Merge pull request #233 from maarten-boot/temp2

MooCow · web-flow · commit 38fb737c9d0d · 2022-11-04T13:17:54.000Z
add support for iana domains
diff --git a/README.md b/README.md
@@ -62,6 +62,9 @@ Raise an issue https://github.com/DannyCork/python-whois/issues/new
  * all tests from the original program are now files in the ./tests directory
  * test can be done on all supported tld's with -a or --all and limitest by regex with -r <pattern> or --reg=<pattern>
 
+2022-11-04: maarten_boot
+ * add support for Iana example.com, example.net
+
 ## Support
  * Python 3.x is supported.
  * Python 2.x IS NOT supported.
diff --git a/test2.py b/test2.py
@@ -4,7 +4,6 @@
 import re
 import getopt
 import sys
-import json
 
 Verbose = False
 Failures = {}
diff --git a/whois/_2_parse.py b/whois/_2_parse.py
@@ -63,44 +63,34 @@ def cleanupWhoisResponse(
     verbose: bool = False,
     with_cleanup_results: bool = False,
 ) -> str:
-
-    if 0:
-        if verbose:
-            print(f"BEFORE cleanup: \n{response}", file=sys.stderr)
+    tmp2 = []
 
     tmp: List = response.split("\n")
-
-    tmp2 = []
     for line in tmp:
         # some servers respond with: % Quota exceeded in the comment section (lines starting with %)

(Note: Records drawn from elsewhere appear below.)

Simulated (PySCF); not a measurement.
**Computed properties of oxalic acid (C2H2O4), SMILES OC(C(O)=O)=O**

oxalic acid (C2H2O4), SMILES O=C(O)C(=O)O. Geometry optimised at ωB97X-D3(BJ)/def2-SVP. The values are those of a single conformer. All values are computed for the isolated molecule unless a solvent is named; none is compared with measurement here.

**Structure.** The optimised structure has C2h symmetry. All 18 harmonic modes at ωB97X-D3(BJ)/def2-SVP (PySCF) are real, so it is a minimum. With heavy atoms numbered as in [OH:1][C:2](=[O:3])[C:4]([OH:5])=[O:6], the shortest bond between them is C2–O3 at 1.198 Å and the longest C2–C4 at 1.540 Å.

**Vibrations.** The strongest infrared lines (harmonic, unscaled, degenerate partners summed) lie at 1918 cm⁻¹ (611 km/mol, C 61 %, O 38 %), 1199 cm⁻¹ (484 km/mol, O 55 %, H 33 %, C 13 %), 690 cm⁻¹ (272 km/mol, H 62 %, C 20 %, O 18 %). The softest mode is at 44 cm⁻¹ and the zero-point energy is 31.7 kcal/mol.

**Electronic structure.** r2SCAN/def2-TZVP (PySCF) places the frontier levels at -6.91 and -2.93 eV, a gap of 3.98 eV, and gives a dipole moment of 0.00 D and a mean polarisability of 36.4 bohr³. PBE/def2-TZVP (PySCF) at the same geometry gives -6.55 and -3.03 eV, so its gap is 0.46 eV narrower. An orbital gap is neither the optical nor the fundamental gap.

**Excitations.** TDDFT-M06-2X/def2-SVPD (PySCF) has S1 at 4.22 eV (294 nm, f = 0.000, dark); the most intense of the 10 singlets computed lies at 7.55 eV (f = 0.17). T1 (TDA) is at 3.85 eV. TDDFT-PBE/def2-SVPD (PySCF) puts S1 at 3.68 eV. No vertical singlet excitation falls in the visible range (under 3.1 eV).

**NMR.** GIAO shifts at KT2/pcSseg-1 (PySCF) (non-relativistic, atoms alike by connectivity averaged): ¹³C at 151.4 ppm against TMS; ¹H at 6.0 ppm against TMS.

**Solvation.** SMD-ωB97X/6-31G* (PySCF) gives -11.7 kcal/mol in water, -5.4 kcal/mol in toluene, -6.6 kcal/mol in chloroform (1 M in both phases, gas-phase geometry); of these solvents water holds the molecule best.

         if "quota exceeded" in line.lower():
             raise WhoisQuotaExceeded(response)
 
-        if with_cleanup_results is True and line.startswith("%"):
+        if with_cleanup_results is True and line.startswith("%"):  # only remove if requested
             continue
 
-        if "REDACTED FOR PRIVACY" in line:
+        if "REDACTED FOR PRIVACY" in line:  # these lines contibute nothing so ignore
             continue
 
-        if line.startswith("Terms of Use:"):
+        if line.startswith("Terms of Use:"):  # these lines contibute nothing so ignore
             continue
 
         tmp2.append(line)
 
-    response = "\n".join(tmp2)
-    if 0:
-        if verbose:
-            print(f"AFTER cleanup: \n{response}", file=sys.stderr)
-
-    return response
+    return "\n".join(tmp2)
 
 
 def handleShortResponse(
     tld: str,
     dl: List,
     whois_str: str,
     verbose: bool = False,
-): # returns None or raises one of (WhoisQuotaExceeded, FailedParsingWhoisOutput)
+):  # returns None or raises one of (WhoisQuotaExceeded, FailedParsingWhoisOutput)
     if verbose:
         d = ".".join(dl)
         print(f"line count < 5:: {tld} {d} {whois_str}", file=sys.stderr)
@@ -150,6 +140,7 @@ def handleShortResponse(
     # ---------------------------------
     raise FailedParsingWhoisOutput(whois_str)
 
+
 def doDnsSec(whois_str: str) -> bool:
     whois_dnssec: Any = whois_str.split("DNSSEC:")
     if len(whois_dnssec) >= 2:
@@ -158,35 +149,79 @@ def doDnsSec(whois_str: str) -> bool:
             return True
     return False
 
-def doSourceIana(whois_str: str, verbose: bool = False) -> str:
-    # here we can handle the example.com and example.net permanent IANA domains
-
-    if verbose:
-        msg = f"i have seen source: IANA"
-        print(msg, file=sys.stderr)
-
-    whois_splitted = whois_str.split("source:       IANA")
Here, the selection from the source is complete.